|Vintage Sanford Prismacolor watercolor pencils|
A while back, I was digging through a box of art materials I had had for a long time, looking for something, when I came across a few random Sanford-branded Prismacolor watercolor pencils. I don’t know why I had only a few or when I had acquired them, but I’m guessing I’ve had them since the early 2000s or possibly even the ‘90s.
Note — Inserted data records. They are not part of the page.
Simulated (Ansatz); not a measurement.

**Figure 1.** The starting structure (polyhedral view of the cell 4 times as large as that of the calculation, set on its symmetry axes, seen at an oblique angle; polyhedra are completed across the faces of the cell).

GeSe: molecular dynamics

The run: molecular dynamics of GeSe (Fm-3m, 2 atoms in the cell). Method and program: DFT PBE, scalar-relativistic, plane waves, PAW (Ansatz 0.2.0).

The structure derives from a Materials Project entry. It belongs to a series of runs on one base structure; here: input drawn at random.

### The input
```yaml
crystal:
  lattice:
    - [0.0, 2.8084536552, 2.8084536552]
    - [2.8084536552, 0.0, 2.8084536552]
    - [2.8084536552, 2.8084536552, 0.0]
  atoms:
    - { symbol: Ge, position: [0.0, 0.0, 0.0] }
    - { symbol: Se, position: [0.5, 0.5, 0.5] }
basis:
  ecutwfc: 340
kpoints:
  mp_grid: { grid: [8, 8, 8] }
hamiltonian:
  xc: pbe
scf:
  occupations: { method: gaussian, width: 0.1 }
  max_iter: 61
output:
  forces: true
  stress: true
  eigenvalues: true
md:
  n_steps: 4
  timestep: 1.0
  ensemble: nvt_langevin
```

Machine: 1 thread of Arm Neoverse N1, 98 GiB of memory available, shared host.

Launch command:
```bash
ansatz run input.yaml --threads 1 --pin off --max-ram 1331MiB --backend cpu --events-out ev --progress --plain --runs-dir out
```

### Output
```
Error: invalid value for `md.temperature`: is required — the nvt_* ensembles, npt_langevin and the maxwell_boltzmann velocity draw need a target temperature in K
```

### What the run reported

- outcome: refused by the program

Curious, I gave them a scribble. They are nearly as soft as traditional (wax-based) Prismacolor pencils, and the cores are equally thick. In application, they feel very similar to traditional Prismacolors, too – a bit waxy, almost like crayons. The big surprise, however, came when I gave the swatches a swipe with a waterbrush: Their pigment quality is very high. My interest piqued, I started looking for more on eBay and fairly quickly found a nearly new set of 24 at an excellent price (half the price of a contemporary set).
|Gold unfinished end.|
Based on the Sanford branding, these USA-made Prismacolor watercolor pencils first came out in the ‘90s. Like traditional Prismacolor pencils, the lacquer on the round barrel indicates the core color, and the end is unfinished. Branding, color name and color number are printed in gold. To set them apart as watercolor pencils, they also have a gold end.
Although the set gives me a good color selection, I had so much fun using only primary colors when I reviewed Cretacolor Marino pencils recently that I decided to do it again with the Prismacolors: I chose Crimson Red, Sunburst Yellow and Copenhagen to make the apple sketch. Compared to the Marinos, the Prismacolors are so highly pigmented that I didn’t need to apply many layers. They blend beautifully and easily. I left the cast shadow unactivated so that the dry application could be seen. Since they are very soft, the Stillman & Birn Beta paper’s tooth is apparent (I like the optical blending that occurs with dry pencils).
Many vintage pencils are not comparable to contemporary pencils, either due to lack of pigment or some other factor. However, I had such a good experience making the apple sketch that I did something I rarely do in reviews of vintage pencils: I made comparison swatches with my most-often used contemporary water-soluble colored pencils. The swatches below show heavy applications of Faber-Castell Albrecht Durer, Caran d’Ache Supracolor and Caran d’Ache Museum Aquarelle next to the vintage Prismacolor. The Prismacolor competes very favorably in pigment content and solubility with all of them. In softness, it is probably closest to Supracolor but waxier in application.
I wonder if these old Prismacolors ever came in sets larger than 24. . . ? Looking at Mexican-made contemporary sets on Blick and Amazon, the largest seems to be 36 – a far cry from the staggering 150 colors available in Prismacolor Premier’s traditional line. Prismacolor is obviously not making the same investment in water-soluble colors, so perhaps that was always true.
Regardless of the number of colors available, I’d be leery of the quality of any contemporary Prismacolors (I’ve ranted about them previously . . . I had to toss a set after the cores continually broke as if already broken inside the barrel). But I’m going to keep poking around on eBay to see if a larger vintage set ever shows up (based on the price I paid, I don’t seem to have much competition from other buyers!). In the meantime, I’m delighted that I grabbed these pencils and will happily use them.
When I reviewed my Holland sketch kit, I mentioned that I was unhappy with the brick red I had been using and wanted to find a replacement. The Prismacolor set includes a Terra Cotta that might be what I’m looking for – I’m eager to give it a try in the field.